Convocation, Awards and Professorships Celebrated

President Michael Engh, S.J., convened the 2012-2013 academic year at a Mission Church ceremony, by celebrating honors bestowed on several faculty and staff members and sharing ways SCU is working to overcome its newest challenges.

SANTA CLARA, Calif., Sept. 12, 2012— Santa Clara University’s President Michael Engh, S.J., convened the 2012-2013 academic year at a Mission Church ceremony Tuesday evening, by celebrating honors bestowed on several faculty and staff members and sharing ways SCU is working to overcome its newest challenges.

Engh highlighted two employees who received special honors for professional excellence: Susan Popko, assistant vice provost for international education, was named one of three AIEA Presidential Fellows by the Association for International Education Administrators. The award singles her out to receive special mentoring as an emerging leader in the field of international education.  

Jim Koch, professor of management at the Leavey School  of Business and a director at the Center for Science, Technology, and Society, was named Santa Clara University’s first Don C. Dodson Distinguished Professor. The honor, named after SCU's former provost, recognized Koch's contributions to the mission of Santa Clara, which Engh said are “both broad and deep, spanning scholarship, teaching, service to the profession and leadership of high-impact initiatives, particularly those in the area of social justice.”

Endowed professorships announced by Provost Dennis Jacobs during the event include: 

•    Greg Baker, management, Naumes Family Professor
•    Sanjiv Das, finance, William and Janice Terry Professor
•     Valerio Ferme, modern languages and literatures, Harold and Edythe Toso Professor
•    Kristin Heyer, religious studies, Bernard J. Hanley Professor
•    Ed Maurer, civil engineering, Robert W. Peters Professor
•    Thomas Plante, psychology, Augustin Cardinal Bea, S.J., University Professor
•     Sally Wood, electrical engineering, Thomas J. Bannan Professor

Engh discussed some of the challenges facing SCU, such as keeping up appropriately with technological innovation and balancing Jesuit educational priorities with calls for accountability and career preparation.  He likened this point in time to the early days of the Jesuit order, when the order had to be “brokers of culture” between their superiors in Europe and the diverse people they served.
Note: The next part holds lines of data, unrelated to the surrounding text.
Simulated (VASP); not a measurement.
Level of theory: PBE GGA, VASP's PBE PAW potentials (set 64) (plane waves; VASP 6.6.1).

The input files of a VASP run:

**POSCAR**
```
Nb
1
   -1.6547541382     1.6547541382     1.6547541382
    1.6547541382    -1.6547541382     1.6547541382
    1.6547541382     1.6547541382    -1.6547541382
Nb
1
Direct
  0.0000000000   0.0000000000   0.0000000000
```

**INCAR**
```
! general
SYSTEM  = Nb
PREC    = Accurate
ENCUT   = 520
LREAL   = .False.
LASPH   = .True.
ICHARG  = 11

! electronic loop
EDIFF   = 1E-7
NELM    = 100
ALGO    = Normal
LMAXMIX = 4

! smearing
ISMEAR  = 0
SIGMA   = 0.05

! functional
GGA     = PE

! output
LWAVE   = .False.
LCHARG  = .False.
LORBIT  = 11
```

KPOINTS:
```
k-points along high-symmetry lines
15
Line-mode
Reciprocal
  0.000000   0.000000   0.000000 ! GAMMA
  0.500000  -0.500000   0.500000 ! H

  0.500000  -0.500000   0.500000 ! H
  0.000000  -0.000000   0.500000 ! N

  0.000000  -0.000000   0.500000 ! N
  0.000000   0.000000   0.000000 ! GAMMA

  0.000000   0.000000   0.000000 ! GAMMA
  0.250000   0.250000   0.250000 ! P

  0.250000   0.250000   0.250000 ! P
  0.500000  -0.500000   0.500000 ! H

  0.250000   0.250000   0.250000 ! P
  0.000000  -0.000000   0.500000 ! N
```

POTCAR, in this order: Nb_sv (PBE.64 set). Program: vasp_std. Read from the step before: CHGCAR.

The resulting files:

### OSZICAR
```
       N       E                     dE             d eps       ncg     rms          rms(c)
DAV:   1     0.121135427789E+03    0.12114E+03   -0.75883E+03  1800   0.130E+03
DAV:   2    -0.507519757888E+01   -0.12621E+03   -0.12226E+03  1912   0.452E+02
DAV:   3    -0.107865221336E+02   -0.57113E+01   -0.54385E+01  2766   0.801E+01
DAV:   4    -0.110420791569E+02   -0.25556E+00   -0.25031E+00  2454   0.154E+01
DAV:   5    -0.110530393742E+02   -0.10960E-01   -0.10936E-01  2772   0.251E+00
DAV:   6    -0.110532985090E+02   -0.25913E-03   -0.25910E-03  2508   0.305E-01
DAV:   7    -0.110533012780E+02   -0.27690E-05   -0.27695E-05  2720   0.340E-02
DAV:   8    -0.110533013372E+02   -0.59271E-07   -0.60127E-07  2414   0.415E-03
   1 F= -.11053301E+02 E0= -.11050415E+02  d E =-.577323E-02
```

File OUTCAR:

 Now, Engh said, SCU is striving to balance its Jesuit tradition with the need to keep up with the latest information technology, prepare students for careers, and continue providing access in an inclusive fashion.

Several changes are underway with those objectives in mind, Engh said:

* The Faculty Collaborative for Teaching Innovation, to nurture and support innovations in pedagogy among faculty; create interdisciplinary communities of faculty; and establish a network of mentors to identify opportunities.
*A collaborative-learning-spaces pilot initiative.

*A mobile-technologies pilot initiative for student learning

*A Markkula Center for Applied Ethics experiment with “Massive Open Online Course” offerings, to share the Center’s hallmark business ethics program with a greater number of alumni, corporate and professional groups, and the global Jesuit network.

*A new “place-based initiative” by the Ignatian Center for Jesuit Education, involving new outreach in San Jose for students, faculty and staff

“We educate beyond professional competence and job preparation,” said Engh. “Our common mission possesses significance, a holiness, because of its broad implications for the well-being of our fellow human beings, our community, and the care of our planet.”